The HIS software suite was created by Geoff Broughton in 1988 and this allowed the network to blossom. Over the next 22 years, Geoff continually enhanced the HIS system, developed the "Quality Circle" with colleagues, created the AURN data ratification methodology, trained the data team members and devised the "Data Ratification Production Line" approach. AEA Harwell (aka NETCEN) also managed many other non-Defra monitoring sites. The total number of operational sites in 2010 was in excess of 300 with 1,300 sites in the archive. HIS allowed us to collect data from any existing customer site with any instrument / data logger hardware. No one was ever turned away because we could not poll the data. This impressive data collection to ratification machine was running at optimal speed until June 2010 when redundancies were announced.

The data throughput of hourly means has grown tremendously over the years. In contrast, the number of data processing staff started with about 4 in 1982 and became about 12 in 2009. The majority of these people did not work full time on data. The power of the HIS system allowed us to become much more efficient and report data to a faster timetable. HIS was devised to bring to the attention of the data team anomalies that needed further attention. All the relevant information such as engineer reports, diary entries and calibrations were instantly available online. The majority of the data (~95%) could therefore be processed automatically with the minimum of manual intervention.

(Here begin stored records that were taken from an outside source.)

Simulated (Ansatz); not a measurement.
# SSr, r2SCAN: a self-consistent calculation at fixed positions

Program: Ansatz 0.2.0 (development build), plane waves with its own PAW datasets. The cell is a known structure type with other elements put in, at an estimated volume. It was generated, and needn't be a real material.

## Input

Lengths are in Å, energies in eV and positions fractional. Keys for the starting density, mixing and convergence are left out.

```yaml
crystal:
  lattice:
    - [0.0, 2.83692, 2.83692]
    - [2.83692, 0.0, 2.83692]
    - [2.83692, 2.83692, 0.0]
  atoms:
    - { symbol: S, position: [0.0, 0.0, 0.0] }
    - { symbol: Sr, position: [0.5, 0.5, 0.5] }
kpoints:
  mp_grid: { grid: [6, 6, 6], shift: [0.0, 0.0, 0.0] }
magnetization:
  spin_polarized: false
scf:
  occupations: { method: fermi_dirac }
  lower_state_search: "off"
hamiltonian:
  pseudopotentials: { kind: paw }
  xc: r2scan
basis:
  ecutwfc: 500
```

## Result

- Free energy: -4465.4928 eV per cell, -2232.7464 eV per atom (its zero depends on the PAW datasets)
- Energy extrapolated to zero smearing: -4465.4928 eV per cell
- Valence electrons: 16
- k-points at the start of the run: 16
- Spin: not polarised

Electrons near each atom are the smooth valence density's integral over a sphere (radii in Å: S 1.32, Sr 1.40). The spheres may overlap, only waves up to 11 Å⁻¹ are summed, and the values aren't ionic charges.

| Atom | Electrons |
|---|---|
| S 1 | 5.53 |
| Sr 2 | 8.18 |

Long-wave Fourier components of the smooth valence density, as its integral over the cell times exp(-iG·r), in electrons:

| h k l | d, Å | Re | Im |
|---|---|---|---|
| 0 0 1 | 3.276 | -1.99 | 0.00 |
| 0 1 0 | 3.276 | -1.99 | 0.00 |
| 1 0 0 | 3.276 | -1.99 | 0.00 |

The data team always created high quality data. This was often shown on real-time web sites where the pressure to maintain data throughput, day and night, was intense. Anomalous peaks had to be quickly corrected because warning alerts were issued to stakeholders. The "Data Ratification Production Line" allowed us to gather the huge range of diverse information that was needed to systematically polish the measurements. Corrected data were continuously uploaded to public web sites within 5 minutes. Online users could see the real-time data being slowly improved until the final data were published. Consequently, we never missed a Defra ratification deadline after 27 quarterly cycles.

We were often criticised for providing a Rolls Royce service. This was a bit unfair but we were easily the best.